Why Didn't You Tell Me?

It was a cool saturday morning in the month of May. Mummy had gone out, and everyone at home was busy doing something. My brothers were in their room gisting about the odyssey of a popular Nigerian artiste. Dad was in the veranda, meditating on a few scriptures of the Bible. Of course, I was also busy - I was in mum's room taking a full gaze of my anatomy in front of a 6ft high mirror. I was thirteen and growing fast in stature.

I concentrated more on my visage, helping myself with mum's makeups. It was great fun, standing in front of the mirror and exploring with my mom's eye pencil and lipstick. After some moments of exploration, I wiped my face with a towel and said to myself- "makeups are not really good on me. I think I look better when I'm natural. Then I took up the eye pencil and drew very ugly tribal marks all over my face. "Hmm-mm, tribal marks aren't good for me either, thank God I don't have any" I said as I put the pencil back in place.

Rejoice! Rejoice!!

That was dad calling me. "Yes daddy" I answered as I ran to meet him at the veranda. "Go and buy 5 litres of petrol," he said as he drew out a thousand naira note from his wallet. This NEPA people sha, the money I have spent on petrol these past few years is enough to send all my children to school abroad," he said as he hissed. I took the money from him, went to get the keg and dashed out. The petrol station was not too far so I decided to trek and keep my fare for some biscuits.

I noticed people staring. At first, I thought it was the normal glancing. But it was not. I met a woman who was a chorister in our church and greeted her. Instead of replying, she was staring at me with her eyes protrude and eyeballs dancing from left to right. In fact, everyone I met on the way stared. Men, women, the young, the old and I think, the blind too.

I got to the station, bought the petrol and returned home. My immediate younger brother came to open the gate after I had knocked. "What the hell is this on your face?" he asked as he let me in. It was then that it dawned on me that I did not get rid of the tribal marks I drew on my face before dad called me. I ran to the mirror to confirm this and alas it was still ther. I started weeping and blaming everyone especially my brother. "Why, Why? Why didn't you tell me before I went out? But you saw me while I was leaving and you did not tell me. No wonder everyone was staring. Why did you not tell me?," I said amidst tears.

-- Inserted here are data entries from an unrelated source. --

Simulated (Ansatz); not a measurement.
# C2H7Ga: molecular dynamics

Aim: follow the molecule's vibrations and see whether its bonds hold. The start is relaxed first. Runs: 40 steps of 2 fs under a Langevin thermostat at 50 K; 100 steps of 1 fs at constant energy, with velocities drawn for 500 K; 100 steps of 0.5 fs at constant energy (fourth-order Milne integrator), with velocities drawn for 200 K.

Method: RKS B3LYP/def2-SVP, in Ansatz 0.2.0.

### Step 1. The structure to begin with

This is a story that leaves you thinking. Life is a mirror. Many people enjoy life in this mirror, get carried away with the pleasure, get painted with consequences and forget to have a clean wash before leaving the mirror. And then embark on the next journey with the ugly marks still on their faces. Then when the facts of the marks are brought to their knowledge, they tend to shift blames on others. Just like me, "Why didn't you tell me?" is the question a lot of people ask others when they ought to ask themselves "Why did I do it?". Sometimes we act silly and blame others. Learn not to shift blames. Accept responsibilities for your actions and learn from them.